ALEX BRUMMER: Greensill slipped through regulatory net

ALEX BRUMMER: What is most disturbing about the Greensill affair is how it slipped through the regulatory net

There is so much in the Greensill-Gupta scandal that is familiar. Gullible politicians including former prime minister David Cameron and Scottish First Minister Nicola Sturgeon were naively drawn towards business hooligans without carrying out proper due diligence on the people or enterprises with whom they were doing deals. 

Cameron misused the status of the great office he once held to curry favour from civil servants and Chancellor Rishi Sunak. 

Admirers of Lex Greensill, founder of Greensill Capital, believed the Australian financier had broken the mould with a techversion of invoice financing otherwise known as factoring. 

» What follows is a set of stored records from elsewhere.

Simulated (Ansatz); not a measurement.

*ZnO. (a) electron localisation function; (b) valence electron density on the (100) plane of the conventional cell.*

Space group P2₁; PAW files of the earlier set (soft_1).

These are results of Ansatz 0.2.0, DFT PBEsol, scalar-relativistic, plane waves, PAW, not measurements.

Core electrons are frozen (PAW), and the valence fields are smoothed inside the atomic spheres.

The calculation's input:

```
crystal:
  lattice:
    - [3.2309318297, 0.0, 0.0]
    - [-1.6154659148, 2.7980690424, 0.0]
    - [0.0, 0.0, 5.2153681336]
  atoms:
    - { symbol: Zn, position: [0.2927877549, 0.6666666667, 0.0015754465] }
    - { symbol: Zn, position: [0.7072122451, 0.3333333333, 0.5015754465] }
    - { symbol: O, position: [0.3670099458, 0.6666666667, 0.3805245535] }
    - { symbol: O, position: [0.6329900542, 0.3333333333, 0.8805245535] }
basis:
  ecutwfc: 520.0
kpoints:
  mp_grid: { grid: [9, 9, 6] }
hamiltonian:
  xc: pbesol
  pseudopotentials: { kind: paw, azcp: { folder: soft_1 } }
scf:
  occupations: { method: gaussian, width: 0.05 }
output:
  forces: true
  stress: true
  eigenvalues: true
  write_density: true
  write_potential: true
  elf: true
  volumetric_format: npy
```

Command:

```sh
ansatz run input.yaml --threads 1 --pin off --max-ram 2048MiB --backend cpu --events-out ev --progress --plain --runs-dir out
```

No action: Former City minister Lord Myners offered early warning of dodgy Greensill practices in June 2019

Greensill borrowed from the financial crisis of the noughties, packaging up dodgy credits of mixed quality and parcelling out to investors via Credit Suisse and others. The customer base included respectable players such as Vodafone but was dominated by Sanjeev Gupta’s GFG Alliance, owner of valuable steel and metal assets in the UK. 

A further common thread is audit. In Britain the main operating company of the complex empire, Greensill Capital, was audited by lower-tier firm Saffery Champness. 

A recurring name in the saga is Grant Thornton, which is running the Greensill insolvency but also happens to be audit adviser to several Gupta enterprises. Grant Thornton is not a clean skin when it comes to audit debacles. What is most disturbing about the Greensill affair is how it slipped through the regulatory net. Sweeping changes driven by Mark Carney, as chairman of the Financial Stability Board in the wake of the financial crisis, were intended to prevent the rise of rogue finance and bring shadow banking within the purview of regulators. Greensill evaded the cracks. 

This in spite of Greensill owning a regulated German bank, working closely with Credit Suisse and the fact that its biggest client, Gupta, was allowed to take control of a UK regulated bank, Wyelands.

Former City minister Lord Myners offered early warning of dodgy Greensill practices in June 2019, but no one at the Bank of England, the Financial Conduct Authority or other UK agencies appears to have taken any notice. 

It is an embarrassing example of regulatory culpability. The concern must be that enforcers chose to give the debacle a wide berth because of friends Lex Greensill and Sanjeev Gupta had in high places. It is only due to the diligence of the Financial Times, The Sunday Times and the Mail titles that the disgrace has not been allowed to rest. 

The only politicians to make a fuss so far are Myners and Labour’s Anneliese Dodds. When the Lonrho imbroglio erupted in the 1970s then prime minister Ted Heath declared it to be ‘the unacceptable face of capitalism’ and sent in Department of Trade inspectors. Such inquiries are unfashionable because of a lack of speed and the use of ‘Maxwellisation’ – endless legal rights of reply. 

There is an alternate solution used to get to the bottom of the swindle at London Capital and Finance and abusive working practices at clothing company Boohoo. That is the judge or QC-led inquiry. 

Both Dame Elizabeth Gloster at LCF and Alison Levitt QC at Boohoo produced sharp reports in record time. Boris Johnson should ask Sunak or Business Secretary Kwasi Kwarteng to set up a similar rapid probe above politics straight away. 

It is critical to keep the faith with capitalism and free markets.